FINCA’s social venture covers 21 countries in Latin America, Africa, Eurasia, and the Middle East.

 Scofield, who cofounded FINCA in 1984 and has served as its top executive since 1994, spoke to a student audience November 29 during an appearance sponsored by the Stanford Graduate School of Business Public Management Program and the student-led Social Venture Club.

 Social enterprises hold the most potential “to effect the kinds of changes our society needs right now,” Scofield said. “I think if we can reach the point where every enterprise is a social enterprise — not just in name, but in action — then maybe we’ll get the world we want.”

 He wasn’t always such a social enterprise advocate, having stumbled into the sector in the early 1970s while he was in his twenties and serving as a Peace Corps volunteer stationed in Guatemala. Scofield’s job then was to help rural farmers get $50 worth of fertilizer to boost their crop yields.

 He said he would never forget the jubilation from the cheering farmers when he delivered their fertilizer. “This small amount of capital had a huge impact relative to its size,” he said. “It was a really life-changing event for them.”
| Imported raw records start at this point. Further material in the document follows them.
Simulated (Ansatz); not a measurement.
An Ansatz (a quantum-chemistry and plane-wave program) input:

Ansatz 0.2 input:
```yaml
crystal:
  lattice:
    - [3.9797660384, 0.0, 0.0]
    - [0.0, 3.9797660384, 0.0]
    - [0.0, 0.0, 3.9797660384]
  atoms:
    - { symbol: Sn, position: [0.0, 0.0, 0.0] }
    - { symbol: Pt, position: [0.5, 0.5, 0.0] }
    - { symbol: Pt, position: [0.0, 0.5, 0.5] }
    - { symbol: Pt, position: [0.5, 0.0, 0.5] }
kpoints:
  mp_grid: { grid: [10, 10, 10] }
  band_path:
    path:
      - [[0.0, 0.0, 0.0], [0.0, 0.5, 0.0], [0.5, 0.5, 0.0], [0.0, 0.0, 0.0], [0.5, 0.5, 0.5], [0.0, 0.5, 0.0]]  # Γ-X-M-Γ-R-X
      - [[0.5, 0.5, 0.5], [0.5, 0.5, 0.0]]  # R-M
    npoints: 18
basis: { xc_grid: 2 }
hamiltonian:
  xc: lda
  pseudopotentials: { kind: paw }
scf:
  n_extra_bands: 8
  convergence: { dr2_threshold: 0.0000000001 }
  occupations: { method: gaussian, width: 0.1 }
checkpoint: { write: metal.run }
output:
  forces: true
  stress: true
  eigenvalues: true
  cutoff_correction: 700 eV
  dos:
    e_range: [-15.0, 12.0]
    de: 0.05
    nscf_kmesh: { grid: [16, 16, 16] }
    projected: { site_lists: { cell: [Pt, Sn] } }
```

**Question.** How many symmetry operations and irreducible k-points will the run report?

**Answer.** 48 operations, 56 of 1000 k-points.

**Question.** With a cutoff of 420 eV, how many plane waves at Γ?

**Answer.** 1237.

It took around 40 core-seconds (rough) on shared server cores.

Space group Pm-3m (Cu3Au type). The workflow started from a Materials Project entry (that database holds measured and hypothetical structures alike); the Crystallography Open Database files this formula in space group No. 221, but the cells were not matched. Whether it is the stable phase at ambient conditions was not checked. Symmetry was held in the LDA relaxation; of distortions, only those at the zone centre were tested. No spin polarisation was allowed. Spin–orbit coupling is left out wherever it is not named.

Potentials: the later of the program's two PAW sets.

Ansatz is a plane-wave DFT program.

 After returning to the United States just as the nation entered an economic stall, Scofield managed to find a sales position at a vocational school — a job he didn’t like very much. While addressing one high school class, the teacher suggested that rather than speak on vocational training, he instead tell students about his Peace Corps experience. “I began to talk about that, and all the old feelings, all the enthusiasm came back,” Scofield said. “I realized that this was my passion, and I somehow had to find my way back to that.”

 He went to graduate school and, while finishing up master’s degrees in agricultural economics and public policy at the University of Wisconsin-Madison, noticed a job posting for an ex-Peace Corps volunteer who was fluent in Spanish to take a consulting position. Scofield applied and a week later received a letter with a plane ticket to the Dominican Republic, a check for $1,500, and a note saying: “You’re hired. Meet me in Santo Domingo.”

 The position was working for John Hatch, a Fulbright scholar committed to advancing Latin America’s poor with small business loans. The pair soon partnered to found FINCA in 1984 as a means to break the cycle of poverty.

 Back in the 1980s, Scofield said, capital for the poor was so scarce, micro-entrepreneurs in the developing world often had no choice but to borrow from loan sharks charging interest rates of 10% a day.

 While their microloan program did grow, Scofield admitted the pair made critical mistakes. In 1994, his first year as CEO, the nonprofit discovered a $1 million fraud in El Salvador, had their program “hijacked” in Guatemala, and experienced “a diversion of funds” in Mexico.

 It was a “traumatic year, which nearly killed the organization,” Scofield said. While dealing with those crises, other microfinance organizations grew and knocked FINCA from its position as the top micro-lender in several countries.

 They regrouped by beefing up internal controls and diversifying their product line to include savings plans, remittance programs, and micro-insurance policies. They have also embraced idea sharing with other micro-lending groups. For example, they are members of the Microfinance CEOs Working Group, a coalition of microfinance networks that focuses on best practices for ways to make sure their clients fully understand loan terms and don’t get in debt over their heads.

 The microfinance coalition will also strive to measure what he calls its hardest goal — measuring the impact of microfinance by gathering data on clients’ income and expenditure levels.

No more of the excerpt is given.